Pleased with results of its trial that placed tags on men’s clothing, U.K. retailer Marks & Spencer says it plans to extend item-level tagging to multiple stores.
By Jonathan Collins
Tags: Retail
Feb 10, 2004After assessing the results of a trial using RFID tags to track items of clothing at its High Wycombe store near London, U.K. food and clothing retailer Marks & Spencer (M&S) says it plans to extend its trial of item-level tagging. Though final details have to be determined, those additional trials could start as soon as the spring and are expected to extend to a number of M&S stores.
James Stafford

“We are very pleased with the results of the trial. It has proved that the technology works and that it has a contribution to make, but we still have work to do on the business case and the implementation costs,” says James Stafford, technical executive of the Marks & Spencer’s intellectual property. Before rolling out RFID technology across its operations, M&S wants to study the technology and its business potential.
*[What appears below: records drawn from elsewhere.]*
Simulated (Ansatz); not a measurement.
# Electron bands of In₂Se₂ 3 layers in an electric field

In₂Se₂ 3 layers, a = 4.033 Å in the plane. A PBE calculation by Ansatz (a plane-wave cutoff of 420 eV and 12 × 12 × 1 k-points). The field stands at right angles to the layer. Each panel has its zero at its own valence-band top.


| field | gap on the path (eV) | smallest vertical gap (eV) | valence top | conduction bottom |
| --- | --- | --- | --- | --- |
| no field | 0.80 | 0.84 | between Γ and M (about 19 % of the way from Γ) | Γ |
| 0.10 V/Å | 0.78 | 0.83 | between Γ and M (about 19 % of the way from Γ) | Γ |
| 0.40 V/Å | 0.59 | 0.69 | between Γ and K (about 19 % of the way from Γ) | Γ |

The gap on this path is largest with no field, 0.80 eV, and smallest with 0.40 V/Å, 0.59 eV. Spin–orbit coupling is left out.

“We need to understand any clear business benefits, and that will mean a rigorous financial analysis of the cost of any implementation,” says Stafford.

In the initial trial, which was partially funded by the U.K.’s Department of Trade and Industry as part of the New Wave Technology program, M&S tagged 10,000 items of men’s suits, shirts and ties between Oct. 13 and Nov. 7 and sold 7,000 of the tagged items during that period.

Items were tagged with what M&S calls “intelligent labels.” Operating at 868 MHz, the five-inch-long paper labels were developed by Paxar, a White Plains, N.Y., a retailing technology company, and Dewhirst, a major supplier of clothing to Marks & Spencer, with microchips from Swiss company EM Microelectronic.

The company chose to tag three types of menswear because they represented three different ways that clothing items are delivered from the company’s distribution centers to its stores. The suits are shipped on hangers, the shirts are shipped flat in reusable totes, and the ties arrive at the distribution centers in boxes and are then transferred to hangers before shipment to stores.

According to M&S, item-level tagging of its clothing offers the benefits of knowing exactly what stock is in each of its stores. The retailer wants to use RFID to help further its goal of 100 percent stock accuracy that will enable it to ensure the right goods are delivered to the right store at the right time.

As well as tracking shipments to the store, RFID was used to provide an accurate reading of the items remaining in the store at the end of the day. This information was then sent to M&S’ central inventory database to help ensure the right items were delivered the next day. Prior to the trial, the only way this data had been collected was using point-of-sale terminals equipped with bar code scanners. The results of the trial showed that there were significant differences in the true inventory levels, as determined by the RFID system, the estimated inventory levels that were deduced from using information collected by the point-of-sales terminals, which remained in place during the trial.

“All retail businesses suffer from only being able to deduce what stock is in a store. They make that deduction by knowing what was set to a store and what has been sold, but errors occur. RFID enables us to know exactly what is in the store,” says Stafford.
The trial used two types of RFID readers with a fixed portals at the distribution center and at the loading bay of the store, and mobile reader, fitted on a cart, that was used to scan garment tags on the shop floor. The trial used readers developed from Intellident and SAMSys technologies.

While M&S maintains the technology trial was a success, the company says its fixed portals read only around 95 to 98 percent of tags that passed through, whereas the mobile reader—which consisted of a PC and a reader mounted on a cart with batteries to run the system for at least two hours—offered greater accuracy as well as flexibility. Although the company may decide to replace its fixed portals with mobile readers, the mobile device used in the trial also had its limitations despite producing 100 percent read rates.

“We needed to be able to read between 1,000 to 2,000 tags a minute, and there are no handheld readers available that can match that kind of speed,” says Stafford. M&S says it expects to modify the mobile reader, making it more rugged and changing its role from that of being a processor of information to that of being merely a transmitter of information in order to cut down on power consumption and battery size.

Wary of some consumer concerns regarding the potential of RFID to help track specific consumer activity, the company posted leaflets at each cash register describing the new tags and explaining that the information on the tags was being used only for stock tracking. The M&S tags carried just a number unique to each garment, which would relate to information such as the product's size, style or color.